*Courtesy BBC, News, Mumbai.
An increasing number of companies in India are offering polygraph tests to individuals and companies trying to catch out deceitful spouses and dishonest employees, prompting critics to accuse them of taking the law into their own hands.
Scientist Deepti Puranaik’s job as a polygraph tester puts her in a position somewhere between judicial inquisitor and nosey friend asking personal questions.
She is paid to probe. Working with the Mumbai-based company Helik Advisory, she conducts several tests each week for private clients who pay anything from $150 to $300 (£94 to £188) to determine whether someone is telling the truth.
“There have been some cases of infidelity where a wife might suspect her husband is cheating on her. In other cases a theft might have taken place and the employer wants to know who may be involved in it,” says Puranaik.
The company conducts polygraph tests in a variety of cases.
Sometimes an employer wants to interview test the integrity of prospective employees before hiring them.
Or the test may be designed to catch a culprit – in an infidelity case for example, a robbery in a company, or a theft in a household where the domestic help is suspected.
The company, which has been operating for a year, says it is getting more and more enquiries every day. Often the desire for confidentiality is a factor that leads people to seek its services.
“Many people don’t want to go to the police because it’s very time-consuming and anything which goes to the police is made public,” says Helik chairman and former head of government forensic services for Maharashtra, Rukmani Krishnamurthy.
American psychologist William Marston (pictured second right) was an early proponent of the lie-detection machine.
Marston believed blood-pressure changes could determine whether someone was lying.
The modern polygraph measures physical changes in a person’s body, such as pulse, breathing and blood-pressure to detect a lie.
“Some clients come to us because they don’t want outsiders to know that a particular robbery has happened in their organisation.”
Anyone who is put forward for a lie-detector test has to consent to it beforehand and undergo a series of preliminary interviews.
Puranaik, who points out that polygraph tests can determine someone’s innocence as well as their guilt, concedes that they are not totally foolproof.
“They are about 80% accurate,” she says.
The polygraph works by measuring physiological changes such as blood pressure, sweating and breathing.
It was invented in 1917 by American William Marston, who was also the creator of the Wonder Woman comic character.
The equipment has been used in India for many years, including by the police.
But in 2010 the country’s Supreme Court deemed polygraph evidence from suspects as invalid.
Alternative lie detection
Before the age of the polygraph, many communities had their own methods of detecting whether they thought someone was being truthful.
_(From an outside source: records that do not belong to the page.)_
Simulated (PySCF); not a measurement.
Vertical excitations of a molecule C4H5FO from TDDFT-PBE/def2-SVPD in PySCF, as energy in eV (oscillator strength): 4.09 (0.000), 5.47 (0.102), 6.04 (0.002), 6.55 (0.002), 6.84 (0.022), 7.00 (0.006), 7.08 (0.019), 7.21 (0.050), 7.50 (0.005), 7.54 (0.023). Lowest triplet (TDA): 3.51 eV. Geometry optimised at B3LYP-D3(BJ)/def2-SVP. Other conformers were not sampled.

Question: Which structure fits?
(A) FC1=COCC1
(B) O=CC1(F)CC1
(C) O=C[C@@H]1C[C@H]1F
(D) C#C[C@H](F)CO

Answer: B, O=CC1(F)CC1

Rome’s ancient Mouth of Truth or Bocca della Verita (pictured) was popularly believed to be a lie-detector. It was thought that the hand of a deceitful person, placed in its mouth, would be bitten off.
Another lie-detecting custom, supposed to originate in ancient China, was for a suspect to be given a grain of rice to chew on. If he was able to spit it out, he was thought to be telling the truth. If he couldn’t, he was seen as a liar.
The ruling stated that such tests were an infringement of an individual’s personal liberty, with the result that no-one can be forced to take one as part of an investigation.
Consensual tests are permitted, although such evidence could not alone secure a conviction, merely be used as supporting evidence.
Helik is one of a small number of private companies in India which have started to offer private polygraphs in the past five years.
The wider private forensic market in India is also growing, with companies offering services such as signature verification (cheque fraud is a big problem in India), handwriting analysis and even personality tests.
With a growing population and an already stretched police force, these firms are filling a gap in the market, and they say their work enables the police to concentrate on more serious crimes.
But some in the legal profession are dubious about private firms taking on these roles.
Bharat Chugh, an advocate at India’s Supreme Court, says better regulation has become essential.
“People are practically taking law into their own hands – they are running a parallel machinery in which they are deciding disputes. This is not very good.”
But Krishnamurthy argues that until the government can build more forensic labs in India, companies like hers can serve both private and public needs, and ultimately reduce the backlog of criminal cases.